Global – The following article is based on the latest Ferrous World Mirror produced by the BIR world recycling organisation for the benefit of its members.
Not least as a result of the ‘highly volatile’ rupee, ferrous scrap imports into India were slashed to 1.3 million tonnes in this year’s April-June quarter after having totalled 6.9 million tonnes in the previous 12 months – equivalent to a decline of almost 25% on an annualised basis. In addition to currency concerns, the country’s scrap consumers are also faced with ‘import duties on scrap, poor domestic demand for finished steel and a slugging economy overall’.
Elsewhere in Asia, China bought several deep-sea cargoes of shredded scrap over a month ago ‘but has been quiet since then’. Taiwan has discontinued its deep-sea scrap buying in recent weeks but containerised purchases ‘continue to be active’. Buyers in Malaysia and Vietnam have been reasonably prominent, but those in Thailand and Indonesia have been showing little interest.
In Japan, meanwhile, mills have been struggling to reflect all scrap price increases in their own finished product values. Current trade opinion in the USA expects October pricing to be ‘sideways or lower’.
Across in Europe, the market is said to be ‘following the familiar pattern of small peaks and troughs seen over the last 18 months or so’. For Europe’s scrap operators, competition for raw material remains fierce, with volumes reportedly 50% below the norm in some areas. However, any scrap price reductions in October ‘may be short-lived’, it is believed, and the general outlook is for an improvement in the final quarter.
In Russia, the larger scrap operators appear to have accumulated winter stock already ‘and so no increase in demand is expected in the coming months’. Meanwhile, the country’s export duties on scrap are scheduled to be cut by 2.5% from October 3 as part of its World Trade Organization commitments.
Meanwhile, domestic stocks of scrap were so low in September that some mills in Ukraine had ‘only enough for a few days of operation’, prompting them to raise their prices by US$ 12 per tonne in order to attract more material.
Based on an extrapolation of eight months of World Steel Association data, the world is on course to produce 67 million tonnes more raw steel and 55 million tonnes more iron in 2013 when compared to 2012, while apparent consumption of purchased scrap is on track to increase by 12 million tonnes.

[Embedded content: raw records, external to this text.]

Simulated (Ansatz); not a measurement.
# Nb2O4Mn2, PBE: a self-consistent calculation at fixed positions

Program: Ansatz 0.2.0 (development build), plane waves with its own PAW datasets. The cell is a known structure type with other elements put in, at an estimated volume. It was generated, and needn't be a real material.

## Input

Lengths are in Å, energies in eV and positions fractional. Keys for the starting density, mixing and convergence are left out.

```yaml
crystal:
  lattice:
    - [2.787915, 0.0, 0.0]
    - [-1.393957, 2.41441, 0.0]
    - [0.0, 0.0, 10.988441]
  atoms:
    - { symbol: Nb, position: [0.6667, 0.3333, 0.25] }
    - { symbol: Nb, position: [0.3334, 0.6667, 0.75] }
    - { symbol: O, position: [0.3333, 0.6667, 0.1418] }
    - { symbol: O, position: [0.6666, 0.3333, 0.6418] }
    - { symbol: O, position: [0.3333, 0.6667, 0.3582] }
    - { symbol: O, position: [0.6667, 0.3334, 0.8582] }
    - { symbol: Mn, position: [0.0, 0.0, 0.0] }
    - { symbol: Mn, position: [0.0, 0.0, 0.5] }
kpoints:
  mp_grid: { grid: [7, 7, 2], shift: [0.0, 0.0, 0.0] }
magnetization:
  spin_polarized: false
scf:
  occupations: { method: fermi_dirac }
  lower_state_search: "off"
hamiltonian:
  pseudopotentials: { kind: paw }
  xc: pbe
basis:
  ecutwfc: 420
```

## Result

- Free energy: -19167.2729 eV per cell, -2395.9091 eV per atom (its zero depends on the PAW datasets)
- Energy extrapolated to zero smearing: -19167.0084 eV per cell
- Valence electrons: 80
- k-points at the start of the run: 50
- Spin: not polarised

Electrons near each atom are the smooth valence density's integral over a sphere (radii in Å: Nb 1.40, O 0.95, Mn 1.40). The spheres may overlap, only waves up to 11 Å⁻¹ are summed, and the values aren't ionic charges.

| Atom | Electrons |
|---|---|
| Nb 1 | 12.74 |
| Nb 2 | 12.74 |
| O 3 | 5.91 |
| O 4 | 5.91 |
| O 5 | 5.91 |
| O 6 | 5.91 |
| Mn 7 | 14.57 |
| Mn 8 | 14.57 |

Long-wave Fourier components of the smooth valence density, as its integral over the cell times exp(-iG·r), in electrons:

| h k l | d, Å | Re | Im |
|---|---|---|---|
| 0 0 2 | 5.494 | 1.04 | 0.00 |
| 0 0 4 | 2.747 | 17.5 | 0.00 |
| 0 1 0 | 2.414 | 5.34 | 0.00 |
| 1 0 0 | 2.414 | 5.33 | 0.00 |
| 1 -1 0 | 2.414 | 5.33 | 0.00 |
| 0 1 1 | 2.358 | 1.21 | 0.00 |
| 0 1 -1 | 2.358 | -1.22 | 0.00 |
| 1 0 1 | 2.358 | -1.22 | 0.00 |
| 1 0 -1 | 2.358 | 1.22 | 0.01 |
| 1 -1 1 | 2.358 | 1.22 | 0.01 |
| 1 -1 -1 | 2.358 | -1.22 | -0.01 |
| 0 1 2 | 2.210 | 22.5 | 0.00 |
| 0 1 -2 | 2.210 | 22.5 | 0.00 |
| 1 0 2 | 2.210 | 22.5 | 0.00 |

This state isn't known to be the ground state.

According to the latest ‘World Steel Recycling in Figures’ update from the BIR Ferrous Division, China’s usage of steel scrap in its production of crude steel jumped 5.1% to 43.4 million tonnes in the first half of this year although its imports fell 8.5% to 2.56 million tonnes. Also, steel scrap consumption in South Korea climbed 1.5% to 16.6 million tonnes in January-June this year despite a 5.3% drop in the country’s crude steel production.
Generally, however, the opening half-year of 2013 saw reductions in steel scrap usage across most of the leading consuming nations. The 7.8% decline in the EU-27 gave a total of 46.1 million tonnes while the USA reported a drop of 8.7% to 26.1 million tonnes. Consumption ebbed too in Turkey (-7.9% to 15.1 million tonnes), Russia (-12.9% to 8.3 million tonnes) and Japan (-2% to 18.6 million tonnes), although Japanese crude steel production actually climbed 1.2% over the same period.
Exporters were particularly hard hit by the steel scrap consumption decline in Turkey as the world’s leading importer slashed its overseas purchases by 18.2% in January-June this year to 9.273 million tonnes. But India’s imports tumbled by an even more dramatic 19.4% to 3.457 million tonnes.
The USA easily maintained its position as the world’s leading exporter of steel scrap despite its overseas shipments dropping 12% to 9.922 million tonnes in the first half of 2013. EU exports fell even more sharply – by 21.5% to 8.145 million tonnes.